Why News Won’t Work Like Murdoch Want’s It To
There is a great deal of information worth paying for, but for the most part, it’s hard to understand why anyone would be incentivized to pay for the news for news is as free as the freedom of speech.
Consider this article from The Wall Street Journal, Google to Start Selling Own Phone Next Year. The article starts off “Google Inc. has designed a cellphone it plans to sell directly to consumers as soon as next year, according to people familiar with the matter.” But to continue reading, you must subscribe.
Shucks, are you going to subscribe to get this news? If you don’t want to subscribe but would like to get some additional information, you can likely find another trusted brand of your choice writing about the same exact news. I found well over 100 articles just from looking on Techmeme alone:
Word gets around quite easily these days, you know? And when it comes to commentary, there will never be any shortage of outrageous personalities to choose from with equal and often greater standards of integrity and speed.
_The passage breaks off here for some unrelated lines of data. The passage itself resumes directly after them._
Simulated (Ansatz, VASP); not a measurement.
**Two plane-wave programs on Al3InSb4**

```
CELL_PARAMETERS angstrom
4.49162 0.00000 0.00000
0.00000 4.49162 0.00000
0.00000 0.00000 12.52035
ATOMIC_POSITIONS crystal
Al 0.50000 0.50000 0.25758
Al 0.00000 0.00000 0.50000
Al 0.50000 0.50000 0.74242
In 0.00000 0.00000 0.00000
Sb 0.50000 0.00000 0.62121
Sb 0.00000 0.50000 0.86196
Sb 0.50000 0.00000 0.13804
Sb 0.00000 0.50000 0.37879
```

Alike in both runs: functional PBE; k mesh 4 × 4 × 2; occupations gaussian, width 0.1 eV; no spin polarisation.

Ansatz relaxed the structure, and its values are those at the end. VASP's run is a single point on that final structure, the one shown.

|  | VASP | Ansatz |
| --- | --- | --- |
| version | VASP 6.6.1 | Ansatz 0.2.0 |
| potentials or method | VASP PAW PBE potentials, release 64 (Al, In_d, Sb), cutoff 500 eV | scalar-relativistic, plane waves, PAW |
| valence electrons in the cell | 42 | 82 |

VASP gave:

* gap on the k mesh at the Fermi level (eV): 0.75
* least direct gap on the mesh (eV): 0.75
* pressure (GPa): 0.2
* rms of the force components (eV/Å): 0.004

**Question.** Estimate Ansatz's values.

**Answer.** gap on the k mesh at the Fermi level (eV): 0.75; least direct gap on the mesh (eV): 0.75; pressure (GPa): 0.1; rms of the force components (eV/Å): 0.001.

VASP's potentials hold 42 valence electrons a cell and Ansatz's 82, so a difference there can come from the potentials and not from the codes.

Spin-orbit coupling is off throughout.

To that end, brands like the WSJ and the NYTimes will suffer when it comes to breaking news because they are no longer unique or valuable in today’s news gathering cycle (as seen for example in today’s news about the Google Phone). The only hope that these companies have is that they have a few journalists on their payroll currently who are popular personalities, like David Pogue and Walt Mossberg, for example. I think Peter Rojas and Ryan Block can be just as influential and I just love their writing style. And even if you put them all behind a pay wall, I’ll likely read the news on their work because whatever they say about the news is itself news.
CNN probably has the biggest problem of all because most of their articles online do not come from personalities, they come from robots (sometimes called staff writers) Aside from Anderson Cooper, can you name any journalist at CNN that you know of? Wolf Blitzer? What if one of these two guys leaves? Is Katie Couric at ABC or CBS and does it matter? Without the personalities who have opinions and put themselves out there and work hard to build up their own personal prominence, news organizations will no longer be able to maintain their own prominence online. It’s the people, people.
Although David Simon has written elsewhere, and even testified before Congress, about online news’ inability to fund trained journalists to report on local court proceedings, crime and politics, I am more concerned about what will happen to international news desks. While I fully agree with dembot that online news sources and social media enjoy smaller informational or economic barriers to entry, and I have argued in earlier posts that much of the commentary I read on Tumblr far exceeds, in both eloquence and intelligence, the opinion pieces you find on the Times, CNN or ABC (the WSJ is now just FOX News with a bow-tie), international reporting is a different beast altogether.
International bureaus and reporters are notoriously expensive, and unless Google, the Huffington Post and other news aggregators can collectively fund and foster a kind of nouveau-Reuters, an international news agency in which trained, bilingual reporters receive the financial and infrastructure support they need, I will remain skeptical about the bromides concerning an anthropomorphized “information” wanting to be free.